“Do not be too moral. You may cheat yourself out of much life. Aim above morality. Be not simply good; be good for something.” –Thoreau

30 March 2010

The answer, in short, is "No!"


You have to read the above article first. Then, if you choose, you can proceed to my short rant.

Let me begin by saying that I firmly believe in all that "takes a village to raise a child" claptrap. I really do. I believe we are responsible for each other. When we see a possibly homeless man passed out on a street corner, we should check on him. When the person in line in front of us at Starbucks is a dollar short, we should hand him the cash. When a child looks lost or scared or simply lonely, we should do what we can to help.

That being said, I think the writer of this article is only looking at this issue from one side. What about the responsibility the mother had toward the librarian? Why did the mother think it would be no big deal to entrust the welfare of her child to the librarian, who was at work and likely had work-related tasks to accomplish? What if she (the librarian) had intended to step out a moment later for her break? What if she was supposed to move to another section? What if, god forbid, she had to pee?

I sincerely doubt the mother would have felt comfortable with the librarian taking the child with her to the washroom while she urinated, so she could continue to keep an eye on her. And yet that's what a babysitter would have done... and isn't the librarian a de facto babysitter in this scenario?

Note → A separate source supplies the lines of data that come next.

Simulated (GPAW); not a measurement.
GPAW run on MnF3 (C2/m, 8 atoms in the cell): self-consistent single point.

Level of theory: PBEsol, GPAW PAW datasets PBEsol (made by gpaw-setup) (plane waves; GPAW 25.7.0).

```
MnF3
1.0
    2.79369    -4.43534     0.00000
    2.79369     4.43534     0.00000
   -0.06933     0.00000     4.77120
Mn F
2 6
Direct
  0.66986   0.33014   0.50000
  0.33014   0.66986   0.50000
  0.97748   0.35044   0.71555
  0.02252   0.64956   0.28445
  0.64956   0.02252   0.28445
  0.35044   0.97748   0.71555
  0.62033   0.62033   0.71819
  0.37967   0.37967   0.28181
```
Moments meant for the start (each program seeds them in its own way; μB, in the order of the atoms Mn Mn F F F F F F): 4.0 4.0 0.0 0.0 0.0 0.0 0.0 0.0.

Parents of small children have to understand that public servants, retail employees, waiters, and other members of "service staff" simply do not have the time to unexpectedly care for someone else's child. News flash: We're busy. It's not like I'm refusing to watch your child out of spite, or because I expect to be paid. The librarian was telling the mother, in no uncertain terms, that she did not feel she could devote the necessary attention to the child if the mother stepped out. Oughtn't the mother thank her for the warning?